The motivation for this proposal is that it makes code generation easier for languages in which package import cycles are not permitted (for example, Go) while not imposing too much of a restriction on definition authors (although this should be validated against existing definitions). Having authors avoid or modify definitions to prevent cycles is likely orders of magnitude less work than allowing cycles but having to support generation for them in languages where this is difficult.

Most current instances in which we have observed cycles are largely incidental -- typically, it's due to a package containing the definition for both an alias type and a complex object, and the complex object references another package that has a different object that references the alias type again. In instances such as this, it's typically possible to avoid cycles by separating the aliases/basic objects from the complex ones.

If this restriction is imposed, there are certain definitions that would no longer be expressable in Conjure -- specifically, currently it is possible to have 2 objects in different packages that reference each other in their fields, but with this modification such a scenario would no longer be possible (any types that mutually reference each other must be in the same package). However, because Conjure does not have any notion of package-level visibility/access, moving the definition should not be a big deal.

Alternatives

If we don't want to impose this requirement on the spec, one possible alternative would be allow this to be a generator or IR option -- IR generators could adopt a --no-cycles option or something similar to that which detects cycles and warns about them or blocks the IR generation if the option is provided. This would allow for the requirement to be checked for/imposed separately from the spec. However, from a tactical perspective of deploying the change, this wouldn't change much, since if an organization is dealing with any generators that don't support cycles, this option/CI check/etc. would likely only be valuable if it were widely deployed and became enforced/the default.

Proposed rollout

If we adopt this proposal, I would propose a rollout like the following:

Counter-arguments

  1. Many languages (such as Java) allow cyclical package references, so this prohibition should not be dictated by the language-agnostic Contour. Furthermore, although Conjure defines a notion of packages and type names and has the requirement that a type name be unique within a package namespace, it has no opinion on how this input is translated to generated code, so it should be the responsibility of the generators to work around any issues (including doing things like generating different Conjure packages into the same language package/namespace if necessary).

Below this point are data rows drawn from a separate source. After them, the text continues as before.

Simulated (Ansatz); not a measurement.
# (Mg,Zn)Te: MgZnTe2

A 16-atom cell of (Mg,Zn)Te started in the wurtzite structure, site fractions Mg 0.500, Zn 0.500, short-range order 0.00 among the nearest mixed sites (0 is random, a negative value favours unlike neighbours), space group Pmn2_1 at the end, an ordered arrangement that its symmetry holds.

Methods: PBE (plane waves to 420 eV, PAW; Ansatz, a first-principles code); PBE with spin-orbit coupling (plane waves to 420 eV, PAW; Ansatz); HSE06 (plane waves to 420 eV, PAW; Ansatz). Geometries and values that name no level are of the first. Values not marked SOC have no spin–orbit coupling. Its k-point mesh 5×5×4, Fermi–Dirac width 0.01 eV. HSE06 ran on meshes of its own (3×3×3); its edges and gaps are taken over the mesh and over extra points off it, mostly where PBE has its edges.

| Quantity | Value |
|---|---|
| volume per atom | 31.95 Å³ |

The above is factually true, but I would argue that, given that there are languages where cycles are problematic and that the Conjure definitions adopt a notion of "namespace/package + name", it is not inconsistent to define and impose a non-cycle requirement in the Conjure definition, especially if it will simplify some classes of generated code.

carterkozak commented 1 year ago
  1. In isolation (ignoring any language support), are cyclical package references something that should be removed from conjure? This is tricky to answer, at face value I don't believe so, especially given the ways that some projects use packages grouping like types as opposed to grouping by service. That's not to say we must root our decision in the answer to this question -- some conjure features e.g. safelong are built based on specific language constraints -- but the trade-offs are important.
  2. What are the impacts to our existing users, both within Palantir and externally? We cannot move forward with any breaking proposal without understanding how much friction it will cause for our users.
  3. The change you describe is a large API break of the sort we have never made to Conjure. I would much rather enforce uniqueness (by setting a single package-name on a per-project basis) to simplify the layout of new projects. Other options include teaching generators to rename classes into a flat package deduplicating simple names. Both of these are compile breaks for impacted languages, however that would vastly reduce the impact surface of any sort of change.
iamdanfox commented 1 year ago

+1 to the idea of saying all types should be unique (ignoring package names) in conjure... then if the golang generator needed to, it could just emit everything to one package?

nmiyake commented 1 year ago

@iamdanfox I think that enforcing unique package names across all of a definition would be a much larger break -- the only real upside I see is that it would somewhat simplify the implementation for the check in the YAML -> IR step, but I don't think that's a huge deal.

And yes, at the extreme, the cycle issue can be worked around by always generating everything into a single package -- since "package + name" is guaranteed to be unique, if we generate everything into a single package using the information, we are guaranteed uniqueness without cycles: ComPalantirApolloDeploymentApiV2Objects_DeclaredConfigOverrides etc. The only true downside here is legibility, although that's a non-zero cost as well (although we could deal with this with heuristics on the generator side like only falling back to single-package output if a cycle exists, doing single-package output but using typename only by default UNLESS there are name conflicts, generating into a single package but also generating type aliases in the package structure, etc.).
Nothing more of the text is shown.